Aspect | Subquery | JOIN |
|---|---|---|
| Readability | Sometimes clearer for simple cases | Better for complex multi-table queries |
| Performance | Can be slower (runs for each row) | Usually faster (optimized by database) |
| Use case | Single value checks, EXISTS | Combining data from multiple tables |
| Best for | Filtering, scalar values | Retrieving columns from multiple tables |
Same result, different approach:
-- Subquery approach
SELECT name
FROM customers
WHERE id IN (SELECT customer_id FROM orders);
-- JOIN approach (often faster)
SELECT DISTINCT c.name
FROM customers c
INNER JOIN orders o ON c.id = o.customer_id;When to use subqueries:
- Checking against a single aggregated value (AVG, MAX, MIN)
- EXISTS/NOT EXISTS checks
- When you need a calculated value for each row
- When subquery logic is clearer than JOIN
When to use JOINs:
- Retrieving columns from multiple tables
- Better performance on large datasets
- More readable for complex multi-table queries
Key Takeaways
What you learned:
✅ Subquery is a query nested inside another query ✅ Scalar subqueries return one value (use with =, <, >, etc.) ✅ Use IN for subqueries returning multiple values ✅ Use EXISTS to check if subquery returns any rows ✅ Use NOT EXISTS for "doesn't exist" checks (better than NOT IN) ✅ Subqueries can appear in SELECT, FROM, WHERE, HAVING ✅ ANY and ALL for comparing to multiple values ✅ Derived tables (subquery in FROM) need an alias ✅ Often JOIN is faster than subquery (but both work)
Coming up next: We'll learn about Common Table Expressions (CTEs) - a cleaner, more powerful alternative to complex subqueries!
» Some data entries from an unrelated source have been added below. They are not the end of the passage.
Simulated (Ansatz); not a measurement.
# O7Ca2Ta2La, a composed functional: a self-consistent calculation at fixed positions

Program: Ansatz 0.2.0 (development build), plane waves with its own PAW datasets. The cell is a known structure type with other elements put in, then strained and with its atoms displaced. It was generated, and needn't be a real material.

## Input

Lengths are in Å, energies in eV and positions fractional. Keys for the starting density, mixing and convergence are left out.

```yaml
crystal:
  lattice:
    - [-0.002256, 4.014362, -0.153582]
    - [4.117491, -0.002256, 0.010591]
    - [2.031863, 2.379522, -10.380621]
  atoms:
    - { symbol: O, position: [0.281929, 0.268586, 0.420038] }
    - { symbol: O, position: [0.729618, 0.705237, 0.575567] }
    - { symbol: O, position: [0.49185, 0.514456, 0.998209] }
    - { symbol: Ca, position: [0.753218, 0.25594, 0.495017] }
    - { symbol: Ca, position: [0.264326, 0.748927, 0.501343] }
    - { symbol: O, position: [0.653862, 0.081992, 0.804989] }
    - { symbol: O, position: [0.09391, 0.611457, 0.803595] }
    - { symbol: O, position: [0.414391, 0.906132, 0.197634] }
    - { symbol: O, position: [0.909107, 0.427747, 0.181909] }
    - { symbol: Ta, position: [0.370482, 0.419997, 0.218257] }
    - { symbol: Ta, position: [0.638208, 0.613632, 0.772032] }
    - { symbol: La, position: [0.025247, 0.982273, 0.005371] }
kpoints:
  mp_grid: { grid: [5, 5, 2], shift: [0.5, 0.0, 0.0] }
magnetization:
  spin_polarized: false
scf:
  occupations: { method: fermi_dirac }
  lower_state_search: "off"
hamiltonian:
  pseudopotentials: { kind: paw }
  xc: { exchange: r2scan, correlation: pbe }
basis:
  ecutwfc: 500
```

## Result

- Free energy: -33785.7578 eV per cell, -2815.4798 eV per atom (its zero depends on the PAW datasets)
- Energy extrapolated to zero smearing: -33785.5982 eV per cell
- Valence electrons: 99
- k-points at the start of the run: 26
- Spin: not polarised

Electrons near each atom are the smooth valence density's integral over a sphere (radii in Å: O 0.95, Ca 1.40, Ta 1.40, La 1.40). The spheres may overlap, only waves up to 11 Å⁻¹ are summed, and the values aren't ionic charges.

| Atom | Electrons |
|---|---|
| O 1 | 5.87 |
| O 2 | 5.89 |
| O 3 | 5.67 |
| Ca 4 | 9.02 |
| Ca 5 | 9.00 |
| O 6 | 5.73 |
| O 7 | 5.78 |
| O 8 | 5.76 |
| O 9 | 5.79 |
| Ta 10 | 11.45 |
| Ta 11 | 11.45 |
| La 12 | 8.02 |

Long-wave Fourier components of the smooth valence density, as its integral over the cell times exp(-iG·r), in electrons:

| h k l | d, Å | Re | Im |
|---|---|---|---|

Practice Exercise: Try these queries:
- Find products more expensive than average
- Find departments where all employees earn > $75k
- Show customers with their total order count (using subquery in SELECT)
- Find employees earning less than their department average
- List products that have never been ordered (using NOT IN or NOT EXISTS)